WHENEVER I sang along when the song ‘Silence is Golden’ played on our radio at home while growing-up in Faux-a-Chaux, the ancient mariner and survivor of two world wars in my father would tell me, ‘Silence is golden in peace time, but not in war!’
I remembered that sort of eerie (and suspenseful) silence when I sat Thursday morning to pen this column for this holiday weekend.
It appears dated for the day after The UWI Council (would have) met in what had earlier been touted as a virtual Final Showdown, a veritable High Noon, Last Draw between The UWI’s two top gunmen (Chancellor and Vice Chancellor), the winner to wear the Sheriff’s Badge for UWIville.
The Report of the Chancellor’s appointed Commission’s Recommendations for The UWI’s future, released earlier this year, was followed by a regional media blitzkrieg that sold the debate as one between the two men who each feel they have the right key to a bright future for the institution.
The debates, exchanges, quarrels and fall-outs at different levels ranged from difficult efforts at seemingly middle-of-the-road and impartial analyses ‘not supporting either side’ to direct allegations, accusations, charges, claims and counter-claims over ‘cloak and dagger’ efforts to rid the university of the ‘activism’ of the current Vice Chancellor and his ‘Old Boys Club’ and replace them with regional private sector Smart Alecs like the current Chancellor, who don’t boast university degrees but do know how to Make the Top Dollar the Bottom Line.
The charges were so thick that the Commissioners came to the Chancellor’s public defense against what they claimed were race-based attacks by those who claimed the (white-skinned) heir to a Trinidad & Tobago family fortune and lists among the wealthiest in the region, was simply out to out the Vice Chancellor for his Reparations advocacy and the involvement of The UWI under his stewardship.
Both ‘sides’ agree the university needs to ensure its biscuits are well-buttered, only disagreeing on which brand of butter.
During the first week of April, the loud silence was broken with the Vice Chancellor unveiling a long string of achievements that included a US $25 million donation from a Silicon Valley outfit – the biggest in The UWI’s history.
Then came the La Soufriere volcano, which not only disturbed the silence but also provided another platform to highlight the positive role of the UWI’s Seismology Research Center and the way the entire university became engaged in offering assistance and solidarity to the multi-island state after 30% of its population was displaced.

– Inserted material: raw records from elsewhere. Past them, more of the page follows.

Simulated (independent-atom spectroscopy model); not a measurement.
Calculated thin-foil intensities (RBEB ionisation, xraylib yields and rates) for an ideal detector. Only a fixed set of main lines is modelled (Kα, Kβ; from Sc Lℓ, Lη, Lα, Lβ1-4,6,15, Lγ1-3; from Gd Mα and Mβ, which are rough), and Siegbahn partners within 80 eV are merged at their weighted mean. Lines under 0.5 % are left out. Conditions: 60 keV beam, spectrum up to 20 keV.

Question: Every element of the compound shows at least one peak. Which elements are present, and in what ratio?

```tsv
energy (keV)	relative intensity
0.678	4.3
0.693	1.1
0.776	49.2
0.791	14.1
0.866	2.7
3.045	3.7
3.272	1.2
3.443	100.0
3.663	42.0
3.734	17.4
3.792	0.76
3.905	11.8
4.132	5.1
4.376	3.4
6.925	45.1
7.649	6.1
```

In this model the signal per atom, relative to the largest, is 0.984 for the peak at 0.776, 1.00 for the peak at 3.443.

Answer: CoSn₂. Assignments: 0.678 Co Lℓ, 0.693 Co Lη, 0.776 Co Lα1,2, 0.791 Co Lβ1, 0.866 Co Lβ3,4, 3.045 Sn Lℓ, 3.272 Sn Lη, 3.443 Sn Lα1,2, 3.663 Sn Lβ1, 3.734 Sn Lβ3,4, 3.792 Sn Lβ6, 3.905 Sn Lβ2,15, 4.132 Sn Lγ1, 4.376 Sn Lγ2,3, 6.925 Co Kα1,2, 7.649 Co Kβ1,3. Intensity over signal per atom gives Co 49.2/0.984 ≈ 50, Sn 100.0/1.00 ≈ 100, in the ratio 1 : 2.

The UWI and the Organization of Eastern Caribbean States (OECS) have been at the forefront of the Caribbean’s response to the emergency created by the volcano eruption, with Saint Lucia as the hub, the closest neighbour to La Soufriere providing a humanitarian bridge to ship and channel aid to St. Vincent and the Grenadines, from where Cuban, Venezuelan and a tremendous amount of regional private sector emergency supplies, equipment and personnel have been transmitted in the three weeks since the eruption next door.
And then came the George Floyd Trial and the finding of the killer-cop guilty on all three counts of murder and manslaughter.
And then came this final week in April and the Vice Chancellor’s virtual press conference celebrating The UWI’s continuing success in climbing the ladder among the highest top-ranking universities in the world for yet another year.
And then, the return of the silence of suspense…
As you read this Saturday column, the UWI Council will have met the day before (Friday the 30th) at the end of a week during which neither of the contending forces made any public statement about intentions or expectations.
Not a word about the demand by the commissioners that the Vice Chancellery be reshaped outside the image and likeness of the Vice Chancellor, not a word about the future of the Vice Chancellor’s contract.
This is a different silence that does not bode well for reporters sniffing for scoops, but does well for the ability of the main players to finally keep their cards – and the game — on the table.
Sir Hilary has been the most flamboyant, far-reaching, visionary and activist Vice Chancellor, incomparable to any other in the unique way he’s led the institution in the past six years up to yesterday.
Not everyone likes or supports his style, but he’s shown the physical, material and practical results of his activist international outreach, which no one can say has been at all injurious to The UWI’s health.
The commission’s entire assessments and findings were made, looking ahead based on past performances and making forward projections and anticipations, considering likely scenarios within the context of distinct and identified possibilities and making recommendations based on worst case scenarios that can happen, but have not.
The Vice Chancellor’s supporters argue, however, that in order to paint the possibility of a dull future the Commissioners may have too-hurriedly overlooked the university’s long string of positive achievements under Sir Hilary’s watch.
But that eerie silence has ended and whether it will be followed by loud applause or more dead silence, will be known by tomorrow when we’ll all know for whom the bells tolled!
The results of yesterday’s meeting will be known across the region later today (Friday), but given the importance of the conclusions to its very future, I have no doubt at all that irrespective of whatever it is, The UWI will be there tomorrow (May Day 2021) – and next year.
Because The UWI’s survived everything thrown at it from the break-up of the Federation to now, for all of over seven decades, mainly, if not only because of the sterling leadership it has enjoyed from then to now — from Sir Arthur Lewis to Sir Hilary Beckles.
And of course, the likes of Saint Lucia’s Professor Sir Roy Augier!
Meanwhile, I dare say: Happy Holiday, UWI!